The humanitarian organization is now working from the city of Khan Younis, north of Rafah, and the center of the Gaza Strip. “In Khan Younis we have restarted operations despite the damage caused to all our facilities,” Lazzarini wrote.

A spokesperson for the organization confirmed to dpa on Saturday evening that UNRWA staff had left Rafah and were continuing their work in Khan Younis.

The Israel Defense Forces (IDF) continued its operation in Rafah, Gaza, on Saturday, despite extensive international criticism.

Israel considers Rafah the last stronghold of the Palestinian militant group Hamas, which sparked the current conflict in Gaza after killing hundreds of civilians in Israel on October 7.

Many of Israel’s allies, however, vehemently opposed a military incursion into Rafah due to the high number of civilians who took shelter there from fighting elsewhere in the coastal area. Since then, many of them have left Rafah again.

According to the head of UNRWA, there are currently 1.7 million people in Khan Younis, in the south of the coastal zone and in the center of the Gaza Strip.

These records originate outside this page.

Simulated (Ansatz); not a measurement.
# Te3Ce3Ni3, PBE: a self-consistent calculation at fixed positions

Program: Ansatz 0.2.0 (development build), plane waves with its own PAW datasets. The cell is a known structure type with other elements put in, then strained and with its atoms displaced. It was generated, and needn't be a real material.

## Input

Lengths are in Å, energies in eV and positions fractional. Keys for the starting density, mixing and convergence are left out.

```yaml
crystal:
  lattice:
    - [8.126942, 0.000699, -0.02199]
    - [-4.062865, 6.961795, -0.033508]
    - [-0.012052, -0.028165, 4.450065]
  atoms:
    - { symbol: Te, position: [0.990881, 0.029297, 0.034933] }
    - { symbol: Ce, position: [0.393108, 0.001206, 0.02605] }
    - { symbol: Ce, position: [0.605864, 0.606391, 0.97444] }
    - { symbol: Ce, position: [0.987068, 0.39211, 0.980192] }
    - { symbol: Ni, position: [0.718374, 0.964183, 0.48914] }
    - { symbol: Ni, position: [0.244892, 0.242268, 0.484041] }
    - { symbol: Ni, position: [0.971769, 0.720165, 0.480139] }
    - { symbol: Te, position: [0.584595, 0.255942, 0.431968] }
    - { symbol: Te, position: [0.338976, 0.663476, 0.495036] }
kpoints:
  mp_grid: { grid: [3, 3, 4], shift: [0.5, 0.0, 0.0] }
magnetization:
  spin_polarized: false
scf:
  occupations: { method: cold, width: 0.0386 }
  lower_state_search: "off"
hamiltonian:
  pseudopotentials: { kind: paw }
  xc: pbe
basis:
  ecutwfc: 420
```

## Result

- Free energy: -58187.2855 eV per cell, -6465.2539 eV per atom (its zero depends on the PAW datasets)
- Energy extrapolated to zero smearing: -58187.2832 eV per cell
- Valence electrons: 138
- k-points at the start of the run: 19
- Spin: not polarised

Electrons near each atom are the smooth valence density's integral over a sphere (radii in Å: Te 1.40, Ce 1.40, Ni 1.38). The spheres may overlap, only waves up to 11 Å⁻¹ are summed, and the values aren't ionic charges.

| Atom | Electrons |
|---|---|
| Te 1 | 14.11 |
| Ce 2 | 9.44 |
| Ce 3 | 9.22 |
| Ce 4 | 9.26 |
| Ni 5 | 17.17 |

UNRWA began to gradually resume its work in Khan Younis following the withdrawal of the Israeli army in April and now mainly provides services there.

Previously, the agency’s work focused on Rafah. Lazzarini said all of the humanitarian organization’s 36 shelters are now empty.

UNRWA said thousands of displaced people now live among rubble and in destroyed facilities of humanitarian organizations in the Jabalia refugee camp, after the Israeli army recently withdrew from the city in the northern Gaza Strip.